A raft of conservative pundits and even one network anchor used the Sunday morning news shows to batter the Nobel committee for awarding President Obama the Peace Prize before he had a chance to turn his lofty rhetoric into historic accomplishments.
The decision, announced Friday, to award Obama the peace prize has drawn widespread astonishment. While past recipients like Al Gore praised the move, even Obama said upon learning of the award that he did not deserve it. "Surprised and deeply humbled," he said he would nevertheless travel to Oslo in December to accept the honor.
But some analysts said the president should have rejected the award outright, and thrashed the committee for in their view prematurely honoring the president.
"It's not clear to me (the committee) speaks for the world. It speaks for five Norwegians," The Weekly Standard's Bill Kristol said on "FOX News Sunday." "This is an anti-American committee."
The Nobel committee said that its decision to honor the president was motivated by Obama's initiatives to reduce nuclear arms, ease tensions with the Muslim world and stress diplomacy and cooperation rather than unilateralism. Critics of the decision, though, took it as a slap at past U.S. military action.
"I think (Obama) should have refused it, respectfully. But I think the second-best thing would be to go over and give a pro-American speech," Kristol said.

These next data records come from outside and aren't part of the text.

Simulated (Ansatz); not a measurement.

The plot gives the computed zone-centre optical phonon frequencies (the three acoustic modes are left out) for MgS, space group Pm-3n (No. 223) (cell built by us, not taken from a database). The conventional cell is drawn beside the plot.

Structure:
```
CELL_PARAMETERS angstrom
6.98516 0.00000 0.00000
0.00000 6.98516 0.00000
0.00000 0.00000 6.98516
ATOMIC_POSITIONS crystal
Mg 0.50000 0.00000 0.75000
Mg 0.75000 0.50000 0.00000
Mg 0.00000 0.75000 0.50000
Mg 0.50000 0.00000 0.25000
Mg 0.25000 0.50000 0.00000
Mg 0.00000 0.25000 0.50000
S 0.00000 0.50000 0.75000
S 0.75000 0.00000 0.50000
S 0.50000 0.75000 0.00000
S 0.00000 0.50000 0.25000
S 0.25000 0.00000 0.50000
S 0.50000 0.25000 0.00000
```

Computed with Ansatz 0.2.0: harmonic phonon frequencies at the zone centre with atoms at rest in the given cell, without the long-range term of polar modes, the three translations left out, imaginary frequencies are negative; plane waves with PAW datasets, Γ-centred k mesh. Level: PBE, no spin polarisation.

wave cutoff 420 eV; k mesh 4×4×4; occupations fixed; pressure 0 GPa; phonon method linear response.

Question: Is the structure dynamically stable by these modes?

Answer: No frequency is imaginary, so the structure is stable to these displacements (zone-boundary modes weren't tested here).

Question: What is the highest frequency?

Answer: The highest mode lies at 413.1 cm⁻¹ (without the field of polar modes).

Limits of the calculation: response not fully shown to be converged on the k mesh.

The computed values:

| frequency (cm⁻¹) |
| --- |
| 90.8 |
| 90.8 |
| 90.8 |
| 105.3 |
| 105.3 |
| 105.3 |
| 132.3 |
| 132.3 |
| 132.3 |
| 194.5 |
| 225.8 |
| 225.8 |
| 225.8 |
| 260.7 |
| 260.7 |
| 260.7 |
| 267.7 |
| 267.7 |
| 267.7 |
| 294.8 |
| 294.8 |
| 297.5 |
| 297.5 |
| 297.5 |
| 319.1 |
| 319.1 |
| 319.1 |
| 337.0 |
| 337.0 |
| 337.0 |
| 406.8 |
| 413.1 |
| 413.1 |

Liz Cheney, daughter of former Vice President Dick Cheney, said for the president to go to Oslo would "sort of add to the farce." She said Obama should send the mother of a fallen U.S. soldier to accept the prize on behalf of the U.S. military, "to send the message to remind the Nobel committee that each one of them sleeps soundly at night ... because the U.S. military is the greatest peacekeeping force in the world today."
Conservative columnist George Will said the Nobel committee essentially awarded Obama for "values and attitudes shared by a majority of the world's population."
"The Nobel Prize committee would with this decision have forfeited its reputation for seriousness if it had a reputation for seriousness," he said on ABC's "This Week."
Some Republicans, like Sen. John McCain, were more reserved in their reaction, simply congratulating Obama for winning the high honor.
"I can't divine all their intentions -- but I think part of their decision-making was expectations, and I'm sure the president understands that he now has even more to live up to," McCain said on CNN's "State of the Union." "But as Americans, we're proud when our president receives an award of that prestigious category."
NPR's Juan Williams said that while Obama has not yet "earned it at this juncture," it's hardly an insult to America.
Democratic strategist Donna Brazile said Obama earned the award by moving to close the Guantanamo Bay detention center and CIA prisons.
But Bob Schieffer, host of CBS' "Face the Nation," said in his brief editorial commentary Sunday that the committee may have done Obama a disservice.
"I would guess no one at the White House was praying for the president to win the Nobel just yet, not because they're selfless humble souls whose only goal is to help humanity but because they are very good professional politicians who would know better than most of us that an undeserved accolade has a high probability of backfire," he said. "I generally agree with the president's approach on foreign policy, but the Nobel Committee did him no favors by giving him the award before he had anything to show for his efforts. ... What the Nobel Committee has managed to change -- and I am sorry to say it -- is the way we look on the prize."